He asks where Roderigo saw Desdemona and how he knew it was her, but
doesn't give him a chance to answer. Instead he complains that being a
father only means pain, and that no father should trust his daughter.
Then it occurs to him that his daughter is not really at fault, and asks
Roderigo, "Is there not charms / By which the property of youth and maidhood / May be abused?" (1.1.171-173).

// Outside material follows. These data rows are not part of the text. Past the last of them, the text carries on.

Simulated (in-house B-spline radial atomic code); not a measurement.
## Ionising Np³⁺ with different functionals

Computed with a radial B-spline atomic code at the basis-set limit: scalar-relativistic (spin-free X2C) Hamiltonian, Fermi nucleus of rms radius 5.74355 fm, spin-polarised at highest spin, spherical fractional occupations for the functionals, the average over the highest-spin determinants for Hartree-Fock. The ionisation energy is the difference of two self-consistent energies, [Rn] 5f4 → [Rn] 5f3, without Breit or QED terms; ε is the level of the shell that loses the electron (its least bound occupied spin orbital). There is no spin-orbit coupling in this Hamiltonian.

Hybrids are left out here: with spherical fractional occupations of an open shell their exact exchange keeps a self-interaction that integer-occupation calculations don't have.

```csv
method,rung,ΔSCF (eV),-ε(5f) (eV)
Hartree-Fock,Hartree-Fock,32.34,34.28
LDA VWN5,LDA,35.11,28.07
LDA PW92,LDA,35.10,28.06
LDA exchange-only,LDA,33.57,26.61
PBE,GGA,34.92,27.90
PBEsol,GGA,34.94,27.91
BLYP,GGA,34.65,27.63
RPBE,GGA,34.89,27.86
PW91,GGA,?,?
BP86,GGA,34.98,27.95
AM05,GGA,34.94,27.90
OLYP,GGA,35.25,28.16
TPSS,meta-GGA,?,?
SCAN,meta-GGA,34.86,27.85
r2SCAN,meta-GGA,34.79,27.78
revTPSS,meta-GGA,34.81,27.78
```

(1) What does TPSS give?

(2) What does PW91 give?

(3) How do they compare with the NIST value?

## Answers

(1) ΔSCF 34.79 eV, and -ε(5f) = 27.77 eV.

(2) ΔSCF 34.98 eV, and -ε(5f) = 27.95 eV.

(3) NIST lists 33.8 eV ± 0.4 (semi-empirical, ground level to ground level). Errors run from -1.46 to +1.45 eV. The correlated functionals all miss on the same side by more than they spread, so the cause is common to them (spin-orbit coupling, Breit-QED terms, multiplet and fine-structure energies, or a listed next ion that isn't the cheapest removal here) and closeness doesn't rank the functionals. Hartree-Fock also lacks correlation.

"Charms" are magic spells, and "the property of youth and maidhood" is
the natural innocence and vulnerability of a girl. He thinks that
perhaps his daughter didn't betray him after all, that perhaps Othello
used magic on her. By the next scene this idea will have developed into
a certainty in Brabantio's mind, and he will accuse Othello of using
both magic and drugs on Desdemona. At present he is so desperate that
he even expresses the wish that Roderigo had had her. What he never
considers is the possibility that Desdemona could be happily in love
with a good man.
Brabantio sends out search parties and then asks Roderigo if he knows
where Desdemona and Othello might be. Roderigo replies that if
Brabantio will get together a party of armed men, he can probably lead
them to the place. Brabantio, a man of power and influence, is sure he
can do that, and so off they go to hunt down Othello. We're looking
forward to seeing who Othello really is. In this scene, he's been
portrayed as a pompous, oversexed, thieving alien, but the portrayal has
been created by his enemies -- a fool, a hypocrite, and a father who
thinks his daughter is his property.
Citations follow this format: (Act.Scene.Line). Line numbers correspond to the Norton edition.
Quote #1
IAGO Even now, now, very now, an old black ram Is tupping your white ewe. Arise, arise! Awake the snorting citizens with the bell, Or else the devil will make a grandsire of you. Arise, I say! (1.1.97-101)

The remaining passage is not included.